Modularity without a Name

A couple years ago, Gilad Bracha posted on the evils of import, referring to the common practice of importing modules by name. He argues that this use of import undermines configurability and reusability of modules. I encourage you to read this article if you have not already done so.

There are at least two fundamental arguments justifying his position:

  1. Adaptation: Import early-binds a module to the features and properties of the module being imported. For flexible configuration and reuse of a module in a wider variety of contexts, it is desirable to influence these properties externally.
  2. Entanglement: Import by name entangles a module with a namespace. This makes it difficult to extricate a module for reuse in a different project – i.e. to port one module requires grabbing its entire ‘dependency forest’. Merging a dependency forest can introduce its own problems due to overlapping names with different versions or meanings.

Bracha goes on to argue for parameterizing modules, which answers the adaptation problem. However, there are problems with parameterization.

Sub-Modules

A useful feature for a module system is the ability to break down large, cumbersome modules into a library of smaller sub-modules, which might be independently usable. In a traditional module system, one would simply break these modules into smaller pieces then import them by name.

However, without import, these dependencies could only be provided by the client. And this could be a bad thing indeed. Consider: module M becomes large and unwieldy, so one breaks it into sub-modules Q and R. With a naive parameterization, one would first need to retroactively repair every client of M to access M(Q,R). If one later decides to break Q down with S,T, one would go back once again and repair this to M(Q(S,T),R).
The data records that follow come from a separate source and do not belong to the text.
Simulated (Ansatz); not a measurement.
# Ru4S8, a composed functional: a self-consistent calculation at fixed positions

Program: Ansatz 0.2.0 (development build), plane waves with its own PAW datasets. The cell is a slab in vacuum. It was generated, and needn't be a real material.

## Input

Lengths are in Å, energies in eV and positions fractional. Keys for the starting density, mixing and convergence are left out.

It seems that module sub-structure is more like an implementation detail than a configuration option. To support modular modules without exposing implementation details to the client, access to specific sub-modules (such as Q, S, T, and R) must be implicitly passed by the client to module M.

Parameterized Namespace

One possible option is to provide a namespace as a parameter. Bracha essentially takes this position, recommending use of a Platform object as a common parameter between modules.

Following the earlier M(Q(S,T),R) example, a client would invoke Platform.Foo.Bar.M(Platform), and module M could access Platform.Foo.Bar.Q(Platform) and Platform.Foo.Bar.R(Platform). Module Q, in turn, could access modules S and T. Module R could just ignore the Platform parameter for now, but it provides a sort of future-proofing: if one later decides to break module R into smaller sub-modules, or to replace R with some other module, the clients will not need to be fixed.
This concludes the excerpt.